‘The Weight of Sacrifice': Nonprofit Fundraising for New World War I Memorial in Pershing Park

Washington, D.C.'s Pershing Park, named for the famed World War I general, may finally get a new memorial.

The nonprofit World War One Centennial Commission is currently working to secure $35 million in funding and D.C. officials’ approval to build a new memorial at the park on 14th Street and Pennsylvania Avenue NW.

“There's an element of sacredness that's being brought to the project because it becomes a memorial,” said Sabin Howard, who is part of the design team for the memorial.

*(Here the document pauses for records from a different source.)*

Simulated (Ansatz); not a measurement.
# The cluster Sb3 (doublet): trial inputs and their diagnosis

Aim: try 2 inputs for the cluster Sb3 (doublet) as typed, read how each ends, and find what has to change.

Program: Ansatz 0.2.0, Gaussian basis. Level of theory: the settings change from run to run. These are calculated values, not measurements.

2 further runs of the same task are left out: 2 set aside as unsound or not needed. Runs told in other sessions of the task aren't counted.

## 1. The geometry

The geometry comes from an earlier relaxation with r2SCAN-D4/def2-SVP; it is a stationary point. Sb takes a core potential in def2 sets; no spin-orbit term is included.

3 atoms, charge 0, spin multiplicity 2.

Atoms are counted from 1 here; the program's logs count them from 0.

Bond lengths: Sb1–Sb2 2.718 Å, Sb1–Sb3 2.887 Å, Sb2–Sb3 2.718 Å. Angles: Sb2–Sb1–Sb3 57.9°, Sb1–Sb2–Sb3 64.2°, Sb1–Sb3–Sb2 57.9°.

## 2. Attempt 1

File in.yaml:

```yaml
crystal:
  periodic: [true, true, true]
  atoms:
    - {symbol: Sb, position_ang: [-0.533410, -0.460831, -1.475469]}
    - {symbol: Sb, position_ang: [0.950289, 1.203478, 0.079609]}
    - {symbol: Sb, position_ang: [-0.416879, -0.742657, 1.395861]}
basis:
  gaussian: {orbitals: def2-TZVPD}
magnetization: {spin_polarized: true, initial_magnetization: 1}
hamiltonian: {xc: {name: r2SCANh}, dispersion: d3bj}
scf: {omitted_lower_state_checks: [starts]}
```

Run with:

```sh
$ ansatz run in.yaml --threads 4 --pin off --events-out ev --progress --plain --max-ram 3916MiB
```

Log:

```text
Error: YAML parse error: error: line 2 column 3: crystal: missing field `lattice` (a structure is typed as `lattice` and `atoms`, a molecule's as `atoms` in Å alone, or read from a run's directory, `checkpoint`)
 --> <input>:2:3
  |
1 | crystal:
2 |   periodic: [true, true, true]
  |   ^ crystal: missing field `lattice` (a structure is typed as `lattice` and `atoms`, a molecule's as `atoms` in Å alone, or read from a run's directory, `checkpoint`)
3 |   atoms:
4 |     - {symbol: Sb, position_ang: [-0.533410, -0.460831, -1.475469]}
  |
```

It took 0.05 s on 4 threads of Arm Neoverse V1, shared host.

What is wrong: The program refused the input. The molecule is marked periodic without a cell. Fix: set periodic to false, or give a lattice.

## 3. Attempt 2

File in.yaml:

Howard, a New York-based sculptor, worked in collaboration with 25-year-old architect Joseph Weishaar, of Chicago, to design the park. Their design, entitled “The Weight of Sacrifice,” was selected out of over 350 entries during a design competition in January.

“How are you going to tell the story of World War I in a way that people are going to get viscerally excited and go home and want to know more about it?” Howard said.

To answer that question, Howard and Weishaar designed a 75-foot long, 7-foot-high wall that would tell the story of the thousands Americans who left families behind to fight in World War I. Howard and Weishaar have been using real-life models to build the “relief wall” which would replace the reflecting pool currently in the park.

“We have to create something that really commemorates the war,” said Weishaar. “It’s starting to slip a little bit from public consciousness.”

The redesign would also bring the 2-acre park to street level to invite people in and is intended to open in 2018, 100 years after the United States entered the war.